In purchasing such cheap goods, we signal to their less responsible producers that we are fine with their business models and production methods. Moreover, we are also giving these companies a comparative advantage vis-à-vis our own companies, which produce according to our established European social and environmental standards and therefore have much higher production costs. In this context, isn’t it a bit unfortunate that it is our companies that pay the wages we earn?

There are approximately 508 millionen EU citizens. The less responsible consumerism of each and every one of us establishes trends that dilute our wealth and destroy our environment. [1]

We, the citizens of Europe, should develop a more balanced consumerism, which helps to sustain our social and environmental standards and stabilises the European economy we depend upon. We have the potential to participate, through our consumerism, in the improvement of corporate culture and the development of goods that are based on production methods that improve our own well-being. We may and shall participate. And in doing so we need to live up to our responsibility.

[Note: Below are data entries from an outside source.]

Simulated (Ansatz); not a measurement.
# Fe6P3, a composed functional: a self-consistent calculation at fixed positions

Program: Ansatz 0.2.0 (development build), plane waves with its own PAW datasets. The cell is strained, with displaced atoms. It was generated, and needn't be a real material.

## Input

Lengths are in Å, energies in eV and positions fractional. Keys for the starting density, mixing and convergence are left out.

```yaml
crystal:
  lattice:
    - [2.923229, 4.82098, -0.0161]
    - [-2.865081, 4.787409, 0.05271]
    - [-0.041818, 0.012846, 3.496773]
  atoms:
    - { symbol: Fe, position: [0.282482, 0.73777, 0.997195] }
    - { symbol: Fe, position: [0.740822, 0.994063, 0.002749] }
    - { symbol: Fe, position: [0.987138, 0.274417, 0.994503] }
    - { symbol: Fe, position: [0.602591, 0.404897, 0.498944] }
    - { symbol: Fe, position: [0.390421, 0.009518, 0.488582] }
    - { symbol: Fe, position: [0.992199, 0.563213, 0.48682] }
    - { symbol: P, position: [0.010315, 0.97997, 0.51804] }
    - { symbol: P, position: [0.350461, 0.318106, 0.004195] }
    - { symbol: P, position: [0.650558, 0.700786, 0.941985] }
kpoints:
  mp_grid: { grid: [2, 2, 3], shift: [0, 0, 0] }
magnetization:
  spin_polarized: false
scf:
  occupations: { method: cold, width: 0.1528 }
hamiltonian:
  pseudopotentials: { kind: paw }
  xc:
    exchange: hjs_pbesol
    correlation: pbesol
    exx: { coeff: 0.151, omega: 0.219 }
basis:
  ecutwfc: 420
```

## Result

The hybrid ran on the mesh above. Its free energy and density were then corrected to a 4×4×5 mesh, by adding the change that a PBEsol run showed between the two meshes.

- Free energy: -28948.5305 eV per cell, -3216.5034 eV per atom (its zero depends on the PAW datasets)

[1]Despite the lack of official documentation on this subject, it is crystal clear that mass consumption of cheap and ethically questionable goods from other less responible markets is rendering our own standards useless. It also damages our common welfare. During the past decades, our mass consumption of cheap foreign goods has already destroyed entire industries in Europe, industries that Europe used to be leading in. And every single citizen is paying the price, even the company owner who is taxed much higher than he would be if our system were responsible.